From: Asmus Freytag (email@example.com)
Date: Sat Jan 29 2011 - 03:38:37 CST
On 1/28/2011 11:56 PM, William_J_G Overington wrote:
> On Friday 28 January 2011, Asmus Freytag<firstname.lastname@example.org> wrote:
>> On 1/28/2011 7:06 AM, William_J_G Overington wrote:
>>> It could be a great project for the Unicode community with input from many people in order to produce a magnificent system that could be of great use.
>> Well, from reading the replies, I get a sense that the Unicode community is saying "no, thank you.!" to this generous offer of doing additional work. Everybody has said it a bit differently, but it comes down to the same thing in the end.
> The use of "Everybody" is far too sweeping. The use of the phrase "Most people who have posted on this topic" would, in my opinion, be fairer.
How about "Overwhelmingly, the answers have been..."
>> I think this is not least because the community is already working on magnificent system of its own that not only *could* be of great use, but already *is* of great use, and which takes dedicated effort to maintain and nurture. In case there's any doubt, I am referring of course to the core Unicode standard of encoding *characters* and not *sentences* and all its many ancillary specifications for which there are large, established user communities already.
> Yes, Unicode is of great use. Yet the fact that it is of great use as it stands is not a reason for not extending it with new encodings.
Interesting logical connection. I didn't make.
Most people that are active in the Unicode community are busy
maintaining or implementing Unicode as defined or to extending it within
its long-standing mandate (see below). Very busy, and very motivated
they are, because that mandate defines something that is demonstrably of
actual *great use*.
>> In other words, the time to come here with great proposals is when you have demonstrated not merely its potential, but actual utility, and when you have found a community willing to embrace and support it.
> Well, there was no harm in trying to see whether the Unicode community was willing to become interested.
I think you've done that. If you've got people who contacted you offline
to work with you further. that's obviously great. But it's time to
conclude this topic on this list for the time being.
Actually, there is a degree of "harm" in long, drawn-out off-topic
discussions on this list. This particular discussion is one that should
end about now, I'd say.
> The idea is after all an idea that would extend the encoding of Unicode and could be of benefit to people. The emoji were encoded so why not some localizable sentences. The emoji are only a small selection of all of the pictograms that could exist and could be encoded: the localizable sentences would be only a small selection of all of the sentences that could exist.

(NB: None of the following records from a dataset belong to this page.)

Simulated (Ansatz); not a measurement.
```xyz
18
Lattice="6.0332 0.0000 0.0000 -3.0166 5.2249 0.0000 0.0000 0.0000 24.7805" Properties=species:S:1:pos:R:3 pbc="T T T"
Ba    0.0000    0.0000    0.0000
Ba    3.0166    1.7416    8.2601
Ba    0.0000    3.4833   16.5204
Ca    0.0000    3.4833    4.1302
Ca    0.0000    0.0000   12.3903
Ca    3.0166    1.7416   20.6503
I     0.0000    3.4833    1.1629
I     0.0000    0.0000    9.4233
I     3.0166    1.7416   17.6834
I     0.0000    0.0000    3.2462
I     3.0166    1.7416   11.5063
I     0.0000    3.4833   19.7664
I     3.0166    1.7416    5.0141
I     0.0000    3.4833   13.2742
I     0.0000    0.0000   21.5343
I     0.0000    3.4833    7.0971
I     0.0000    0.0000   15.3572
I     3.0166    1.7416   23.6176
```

Why emoji, why not the ideographs? Aren't they a better precedent? They
are commonly supposed to each stand for whole words, or concepts. From
there, to sentences it's just a hop and a skip.
Or so it would seem.
Actually, neither of them are precedents. And here is why:
Unicode is about encoding the *elements* of written communications, not
their composition. That's its mandate. And once something can be encoded
as a sequence of elements, Unicode firmly prohibits the encoding of any
The localizability aspect won't help your argument here, because Unicode
has rejected earlier, and much more modest proposals for localizable
numeric punctuation, the *Decimal Separator* which would have been
equivalent to Period of Comma depending on locale. Unicode's mandate
therefore explicitly excludes localizable content.
> The Unicode Technical Committee makes decisions about encoding and it is for the Unicode Technical Committee to decide whether to hold a Public Review on the matter. I am aware that a Public Review is not something for which someone can apply, it is a facility available to the Unicode Technical Committee if they wish to use it to help them in their considerations.
Assuming you had made a proposal that by some stretch of the argument
could be considered to fall within a possible extension of the mandate
for Unicode (this one, as I demonstrated, cannot). So, assuming this,
Even in that case the burden is definitely on you to do the necessary
legwork, build the community, state the case, etc, before coming to the
committee and suggesting it do the work for you. At this stage of any
proposal, even raising the possibility of a review is just out of turn.
Finally, when friendly and well-meaning people on their list donate a
slice of their valuable time and considerable technical expertise to
give you feedback on the problems inherent in your current approach,
then it behooves you to take that advice seriously. That means going
back to the drawing board and reconsidering your approach instead of
simply continuing this discussion with recycled arguments.
Some of the advice, incidentally, in case you missed it, was quite
unequivocal that independent of all the other issues, your chosen level
of technology is inappropriate: this is not something that is best
handled on the plain text level, or should even be considered for a
plaintext implementation. If anything, it requires a higher level
protocol, which means that Unicode, and this list, are not the proper
places to address to move this forward.